Monday, April 09, 2012

Collecting Video Assessments

This week I had the opportunity to work with one of our Pre-Kindergarten teachers who records students and shares those videos with their parents. I've always felt that seeing a student explain their learning trumps any score that we as educators may place upon the work. This setup has the additional bonus of creating an academic history automatically for them. How powerful will it be to give parents a stream of videos of their children learning as a 1st graders, 5th graders, 7th graders and so on.

The biggest limitation to this idea is teachers not having the time to make it happen. Once again we go to the kids to take ownership of their work and manage the process. There are very different  technological expectations depending on the age level, so I cover three possible scenarios: 



Pre-Kindergarten to 3rd Grade 
(or students who are not able to operate a camera)

   STEP 1) Teacher sets up the camera 
              (or when appropriate has an older student help out.)
   STEP 2) Uploads the video into the child's Google Docs.
   STEP 3) Puts the video into a Collection shared with the teacher.

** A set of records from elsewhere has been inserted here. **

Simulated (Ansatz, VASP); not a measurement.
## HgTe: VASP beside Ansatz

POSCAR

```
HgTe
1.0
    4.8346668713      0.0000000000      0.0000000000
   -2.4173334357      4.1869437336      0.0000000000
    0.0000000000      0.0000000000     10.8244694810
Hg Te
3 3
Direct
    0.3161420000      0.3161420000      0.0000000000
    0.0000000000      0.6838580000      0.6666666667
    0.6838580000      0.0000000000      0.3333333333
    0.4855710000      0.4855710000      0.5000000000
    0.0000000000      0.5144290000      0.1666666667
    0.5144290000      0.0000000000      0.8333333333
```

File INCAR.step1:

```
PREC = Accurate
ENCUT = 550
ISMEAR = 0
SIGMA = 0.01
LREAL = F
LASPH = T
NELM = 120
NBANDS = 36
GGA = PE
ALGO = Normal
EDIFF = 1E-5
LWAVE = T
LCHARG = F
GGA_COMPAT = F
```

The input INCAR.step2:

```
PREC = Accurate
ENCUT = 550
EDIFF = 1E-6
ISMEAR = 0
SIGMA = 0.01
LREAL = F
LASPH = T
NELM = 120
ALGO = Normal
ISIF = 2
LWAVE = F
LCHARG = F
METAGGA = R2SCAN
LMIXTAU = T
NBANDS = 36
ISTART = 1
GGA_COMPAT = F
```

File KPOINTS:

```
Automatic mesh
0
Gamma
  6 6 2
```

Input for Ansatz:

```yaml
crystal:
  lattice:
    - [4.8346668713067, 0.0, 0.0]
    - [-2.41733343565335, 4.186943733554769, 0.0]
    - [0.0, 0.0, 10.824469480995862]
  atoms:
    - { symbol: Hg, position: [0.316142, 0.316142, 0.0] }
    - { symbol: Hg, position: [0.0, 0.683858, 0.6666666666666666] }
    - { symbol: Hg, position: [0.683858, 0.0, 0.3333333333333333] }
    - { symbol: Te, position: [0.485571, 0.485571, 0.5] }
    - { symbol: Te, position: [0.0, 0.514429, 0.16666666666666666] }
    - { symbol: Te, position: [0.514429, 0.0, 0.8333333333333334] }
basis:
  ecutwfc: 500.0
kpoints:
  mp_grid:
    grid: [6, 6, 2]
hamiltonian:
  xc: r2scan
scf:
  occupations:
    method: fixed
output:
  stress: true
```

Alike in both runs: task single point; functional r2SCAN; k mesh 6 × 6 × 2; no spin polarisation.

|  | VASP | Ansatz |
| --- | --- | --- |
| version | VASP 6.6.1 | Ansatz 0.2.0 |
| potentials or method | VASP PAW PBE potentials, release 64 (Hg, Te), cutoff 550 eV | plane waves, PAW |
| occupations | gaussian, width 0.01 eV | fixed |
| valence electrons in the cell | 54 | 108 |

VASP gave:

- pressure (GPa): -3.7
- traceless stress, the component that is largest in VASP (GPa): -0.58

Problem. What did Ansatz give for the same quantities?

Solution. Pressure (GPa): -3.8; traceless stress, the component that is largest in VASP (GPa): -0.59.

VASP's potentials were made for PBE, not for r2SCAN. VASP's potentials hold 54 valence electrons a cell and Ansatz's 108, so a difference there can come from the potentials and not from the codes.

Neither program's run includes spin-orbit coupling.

    A couple notes here, we are using a Kodak Zi8 camera similar to the popular Flip camera. Alternatively, you can get an Eye-Fi SD-Card which automatically uploads the video or picture to your own account. The teacher then has to share the video with the student for their parents to see.






4th Grade to 6th Grade 
(or students that are capable of uploading videos, but do not have a one to one device with a camera)

   STEP 1) Student records video with a camera or iPod Touch.
   STEP 2) Student sends the video or picture to their own Picasa Web Album.
The album is shared with their teacher, this only has to be done once.




7th Grade to 12th Grade
(or students who can record and upload on their own.)

   STEP 1) Student records them self with their webcam.
   STEP 2) Student uploads the video to their Google Docs.
   STEP 3) Student slides video into Collection shared with their teacher.
 


This is a terrific way to capture quick reflections by the students. The video adds an element to the conversation by essentially formalizing an informal assessment. It's something you might just ask generally in the class, but with the video you get to see each students reaction singularly without the distractions of the classroom.